Venezuela’s Maduro Recalls Brazil Ambassador Over Coup

Venezuelan President Nicolas Maduro, a close ally of the government of President Dilma Rousseff, dubbed his Brazilian counterpart the victim of a coup.

Venezuelan President Nicolas Maduro recalled his ambassador to Brazil, Alberto Castelar, to Caracas Friday to evaluate the decision of legislators to suspend President Dilma Rousseff from office as part of the ongoing impeachment trial.

“We were evaluating this painful page in the history of Brazil,” Maduro said in a radio and television broadcast on Friday in the wake of a 55 to 22 vote to temporarily remove the president from office for 180 days for allegedly violating budgetary laws.

Maduro echoed Secretary-General of the South American bloc UNASUR, Ernesto Samper, and other leftist government in the region in rejecting the assault on Rousseff, the legitimate president of Brazil. Maduro argued that Rousseff, the first woman president of Brazil, has been the victim of a coup.

The Venezuelan president, a close ally of Rousseff’s government, called the decision of the Brazilian lawmakers “totally unfair play.”

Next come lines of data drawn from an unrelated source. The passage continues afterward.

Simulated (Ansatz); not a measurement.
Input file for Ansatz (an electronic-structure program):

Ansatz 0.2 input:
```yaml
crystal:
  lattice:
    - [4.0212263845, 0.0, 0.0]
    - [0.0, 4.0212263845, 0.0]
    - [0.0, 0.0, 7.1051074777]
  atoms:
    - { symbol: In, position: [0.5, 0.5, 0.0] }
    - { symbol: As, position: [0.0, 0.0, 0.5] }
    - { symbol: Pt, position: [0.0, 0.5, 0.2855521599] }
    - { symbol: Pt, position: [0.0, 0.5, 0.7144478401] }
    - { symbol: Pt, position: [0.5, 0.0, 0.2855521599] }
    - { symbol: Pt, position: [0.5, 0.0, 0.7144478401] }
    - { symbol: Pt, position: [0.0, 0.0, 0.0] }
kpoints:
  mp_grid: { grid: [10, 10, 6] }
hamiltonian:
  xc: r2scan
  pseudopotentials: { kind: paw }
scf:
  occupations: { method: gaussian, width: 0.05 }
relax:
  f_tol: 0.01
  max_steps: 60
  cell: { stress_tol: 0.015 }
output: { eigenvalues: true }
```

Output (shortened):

He also called on all of Latin America and the Caribbean to raise its voice to make the world aware of what is happening in Brazil and in the region.

The move to recall the ambassador to Brazil comes as Maduro also faces a right-wing campaign that seeks to remove him from office.

Brazil’s Senate approved the opening of an impeachment process against Rousseff Thursday, installing Vice President Michel Temer as president temporarily.